Video from Applied Physics/Physics Colloquium: Christian Weinheimer - Direct search for the neutrino mass scale with the KATRIN experiment
Department of Physics
370 Jane Stanford Way, Stanford, CA 94305
Since the discovery of neutrino oscillation, we know that neutrinos have non-zero masses, but we do not know the absolute neutrino mass scale, which is as important for cosmology as for particle physics. The direct search for a non-zero neutrino mass from measuring the endpoint spectra of weak decays is complementary to the search for neutrinoless double beta-decay and analyses of cosmological data.

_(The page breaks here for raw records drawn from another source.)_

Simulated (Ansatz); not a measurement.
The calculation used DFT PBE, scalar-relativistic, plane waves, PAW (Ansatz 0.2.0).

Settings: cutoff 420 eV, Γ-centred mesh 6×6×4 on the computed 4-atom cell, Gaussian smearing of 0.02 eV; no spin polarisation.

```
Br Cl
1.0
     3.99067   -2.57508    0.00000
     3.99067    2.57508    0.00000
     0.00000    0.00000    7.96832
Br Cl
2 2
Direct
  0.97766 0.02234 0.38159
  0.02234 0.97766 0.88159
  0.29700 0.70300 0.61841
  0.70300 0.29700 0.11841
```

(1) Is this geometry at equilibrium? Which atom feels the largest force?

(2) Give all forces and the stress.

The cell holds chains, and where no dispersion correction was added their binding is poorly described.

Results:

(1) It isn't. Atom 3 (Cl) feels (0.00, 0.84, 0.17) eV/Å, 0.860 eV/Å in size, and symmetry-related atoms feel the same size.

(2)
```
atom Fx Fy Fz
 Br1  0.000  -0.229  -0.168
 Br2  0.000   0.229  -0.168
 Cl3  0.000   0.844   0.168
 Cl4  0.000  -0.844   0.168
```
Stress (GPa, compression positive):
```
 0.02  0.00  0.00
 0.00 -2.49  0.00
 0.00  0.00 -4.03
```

The Karlsruhe Tritium Neutrino experiment KATRIN is investigating the endpoint region of tritium beta decay. KATRIN uses a strong windowless gaseous molecular tritium source combined with a huge MAC-E-Filter as high-resolution electron spectrometer. To achieve its neutrino mass sensitivity goal of 0.2 eV/c^2, KATRIN has been putting many technologies at their limits and uses elaborated calibration techniques. From early 2019 on KATRIN is taking high statistics tritium data hunting for the neutrino mass. Already its data of 2019 provide a sub-eV sensitivity and neutrino mass limit. In addition to the presentation of the current status and results KATRIN, an outlook on future improvements and enlarging the KATRIN program to keV sterile neutrinos will be given in this talk.